I'm reading about Lusin's theorem in textbook Optimal Transport for Applied Mathematicians
Let us be more precise: take a topological space $X$ endowed with a finite regular measure $\mu$ (i.e. any Borel set $A \subset X$ satisfies $\mu(A)=\sup \{\mu(K): K \subset A, K \text{ compact} \}=\inf \{\mu(B): B \supset A, B \text{ open}\}$ ). The arrival space $Y$ will be supposed to be second-countable (i.e. it admits a countable family $\left(B_i\right)_i$ of open sets such that any other open set $B \subset Y$ may be expressed as a union of $B_i$; for instance, separable metric spaces are second-countable).
Theorem (weak Lusin) - Under the above assumptions on $X, Y, \mu$, if $f: X \rightarrow Y$ is measurable, then for every $\varepsilon>0$ there exists a compact set $K \subset X$ such that $\mu(X \backslash K)<\varepsilon$ and the restriction of $f$ to $K$ is continuous.
Proof - For every $i \in \mathbb{N}$, set $A_i^{+}=f^{-1}\left(B_i\right)$ and $A_i^{-}=f^{-1}\left(B_i^C\right)$. Consider compact sets $K_i^{\pm} \subset A_i^{\pm}$such that $\mu\left(A_i^{\pm} \backslash K_i^{\pm}\right)<\varepsilon 2^{-i}$. Set $K_i=K_i^{+} \cup K_i^{-}$and $K=\bigcap_i K_i$. For each $i$ we have $\mu\left(X \backslash K_i\right)<\varepsilon 2^{1-i}$. By construction, $K$ is compact and $\mu(X \backslash K)<4 \varepsilon$. To prove that $f$ is continuous on $K$ it is sufficient to check that $f^{-1}(B) \cap K$ is relatively open in $K$ for each open set $B$, and it is enough to check this for $B=B_i$. Equivalently, it is enough to prove that $f^{-1}\left(B_i^c\right) \cap K$ is closed, and this is true since it coincides with $K_i^{-} \cap K$.

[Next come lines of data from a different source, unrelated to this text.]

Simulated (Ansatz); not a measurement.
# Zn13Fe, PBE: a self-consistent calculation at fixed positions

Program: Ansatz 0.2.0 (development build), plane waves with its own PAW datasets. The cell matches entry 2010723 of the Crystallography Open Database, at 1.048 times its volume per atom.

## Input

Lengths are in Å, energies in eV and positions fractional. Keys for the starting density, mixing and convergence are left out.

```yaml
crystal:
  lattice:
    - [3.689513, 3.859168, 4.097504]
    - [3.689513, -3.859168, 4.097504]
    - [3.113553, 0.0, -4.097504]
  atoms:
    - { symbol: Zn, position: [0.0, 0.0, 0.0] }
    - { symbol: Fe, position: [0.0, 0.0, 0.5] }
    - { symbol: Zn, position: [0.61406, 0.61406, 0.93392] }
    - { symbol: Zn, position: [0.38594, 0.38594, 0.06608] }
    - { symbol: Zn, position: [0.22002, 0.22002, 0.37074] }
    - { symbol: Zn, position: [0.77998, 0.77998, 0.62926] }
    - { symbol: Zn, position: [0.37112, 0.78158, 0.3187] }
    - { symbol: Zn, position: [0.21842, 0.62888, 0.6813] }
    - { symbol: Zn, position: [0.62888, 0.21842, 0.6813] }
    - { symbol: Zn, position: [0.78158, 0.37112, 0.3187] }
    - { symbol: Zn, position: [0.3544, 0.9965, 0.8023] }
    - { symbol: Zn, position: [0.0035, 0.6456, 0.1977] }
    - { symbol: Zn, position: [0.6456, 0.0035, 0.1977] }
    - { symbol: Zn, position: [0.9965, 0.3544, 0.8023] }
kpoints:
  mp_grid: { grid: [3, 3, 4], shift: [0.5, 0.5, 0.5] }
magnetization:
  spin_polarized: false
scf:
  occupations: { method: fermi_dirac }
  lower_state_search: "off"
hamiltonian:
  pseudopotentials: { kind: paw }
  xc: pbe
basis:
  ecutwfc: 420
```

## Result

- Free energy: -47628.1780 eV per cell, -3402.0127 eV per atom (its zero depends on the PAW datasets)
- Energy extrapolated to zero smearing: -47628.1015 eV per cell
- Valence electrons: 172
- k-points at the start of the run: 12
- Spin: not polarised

Theorem (strong Lusin) - Under the same assumptions on $X$, if $f: X \rightarrow \mathbb{R}$ is measurable, then for every $\varepsilon>0$ there exists a compact set $K \subset X$ and a continuous function $g: X \rightarrow \mathbb{R}$ such that $\mu(X \backslash K)<\varepsilon$ and $f=g$ on $K$.
Proof - First apply weak Lusin's theorem, since $\mathbb{R}$ is second countable. Then we just need to extend $f_{\mid K}$ to a continuous function $g$ on the whole $X$. This is possible since $f_{\mid K}$ is uniformly continuous (as a continuous function on a compact set) and hence has a modulus of continuity $\omega:\left|f(x)-f\left(x^{\prime}\right)\right| \leq \omega\left(d\left(x, x^{\prime}\right)\right)$ (the function $\omega$ can be taken sub additive and continuous). Then define $g(x)=\inf \left\{f\left(x^{\prime}\right)+\omega\left(d\left(x, x^{\prime}\right)\right): x^{\prime} \in K\right\}$. It can be easily checked that $g$ is continuous and coincides with $f$ on $K$.
My concerns are about the proof of the weak version. First, the author assumes that $X, Y$ are topological spaces where $Y$ is second-countable.
We have $$ \begin{align} \mu\left(X \backslash K_i\right) &= \mu\left(X \backslash (K_i^{+} \cup K_i^{-})\right) \\ &= \mu ( (X \setminus K_i^+) \cup (X \setminus K_i^-)) \\ &\le \mu (X \setminus K_i^+) + \mu (X \setminus K_i^-). \end{align} $$ Also, $\mu\left(A_i^{+} \backslash K_i^{+}\right)<\varepsilon 2^{-i}$ and $\mu\left(A_i^{-} \backslash K_i^{-}\right)<\varepsilon 2^{-i}$. How do we conclude $\mu\left(X \backslash K_i\right)<\varepsilon 2^{1-i}$?
The union of two compact sets is compact, so $K_i$ is compact. Here $X$ is not assumed to be Hausdorff. How do we conclude $K := \bigcap_i K_i$ is compact?
We have $f^{-1}\left(B_i^c\right) \cap K = K_i^{-} \cap K$. We know that $K_i^-$ is compact, but we don't know if it is closed. How do we conclude that $f^{-1}\left(B_i^c\right) \cap K$ is closed in $K$?
It seems to me $\mu$ don't need to be outer regular.
Could you please elaborate on my confusion?